Sure, there will be the day before the All-Star Game (which has the Home Run Derby, anyway), and the two days after the All-Star break (which frankly feel like they last about three months), and if there are no tiebreakers, there will be the day after the regular season before the first Wild Card Game, but other than those -- and we're talking about baseball on all those days anyway -- Tuesday is it, kids. Tuesday -- like, that day that's just after this weekend -- is the last day that baseball will not be a regular part of your day for 252 days.

On Wednesday, the Arizona Diamondbacks will play the Grand Canyon Antelopes -- a university I've written a lot about, incidentally -- and on Thursday the Tigers, Red Sox and Phillies will all play college teams, and then on Friday, Major League teams will start playing each other and then next Saturday, pretty much everybody plays and then we are off.

In Milwaukee, it is currently 28 degrees. There is snow on the ground in New York City. It's in the 40s in Seattle. It's nearly 20 degrees in Philadelphia. You're tired. The news is exhausting. You're cold and cranky and everybody's kids are sick with something, which means that you and everybody you know are sick with something. The world looks dark and freezing and empty. It's mid-February, the worst time of year, on every calendar, on every year. Mid-February is a time to be survived. It's a time to endure.

It feels like it will never end. But know: This is happening, right now, this very second.

This weekend is the last one for more than 250 days that you will not be awash in baseball. Positively awash in it! Next Saturday, there are 16 baseball games. 16! (The Cubs and Pirates are playing split-squad games, which is why you can have more baseball games than there are in fact teams to play them.) They will come every day, everywhere you look, for 250 more days.

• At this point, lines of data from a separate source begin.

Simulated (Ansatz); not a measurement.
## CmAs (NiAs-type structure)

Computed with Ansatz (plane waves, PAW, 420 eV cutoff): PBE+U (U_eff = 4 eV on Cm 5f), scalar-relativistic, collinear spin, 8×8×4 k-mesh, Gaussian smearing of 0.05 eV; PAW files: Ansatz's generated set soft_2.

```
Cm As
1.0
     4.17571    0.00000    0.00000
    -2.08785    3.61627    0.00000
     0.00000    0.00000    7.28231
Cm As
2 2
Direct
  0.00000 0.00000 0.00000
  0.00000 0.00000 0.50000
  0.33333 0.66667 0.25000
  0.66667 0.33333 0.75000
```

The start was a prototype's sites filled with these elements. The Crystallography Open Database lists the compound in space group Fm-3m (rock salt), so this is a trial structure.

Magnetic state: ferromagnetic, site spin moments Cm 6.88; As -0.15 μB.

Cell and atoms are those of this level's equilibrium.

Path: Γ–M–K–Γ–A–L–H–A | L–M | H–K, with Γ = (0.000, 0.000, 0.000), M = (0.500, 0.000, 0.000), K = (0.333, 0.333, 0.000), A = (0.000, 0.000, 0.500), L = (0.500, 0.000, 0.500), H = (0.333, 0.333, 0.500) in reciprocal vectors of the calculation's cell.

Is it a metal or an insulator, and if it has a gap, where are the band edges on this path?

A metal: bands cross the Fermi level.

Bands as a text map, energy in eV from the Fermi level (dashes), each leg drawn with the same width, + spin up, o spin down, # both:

This is the thing about baseball, the thing that I think people don't quite get when they talk about shortening games, or attention spans, or the buzzy Pace Of Play. In his terrific new book "Off-Speed," author Terry McDermott writes that the charm of baseball, what makes baseball work, is that it is a la carte. You can have some of it, you can have all of it, you can take a day off of it … it is always there for you, however you need it. "Baseball awards attention," McDermott writes. "It also rewards inattention. It can be enjoyed at whatever level of focus you want to give it."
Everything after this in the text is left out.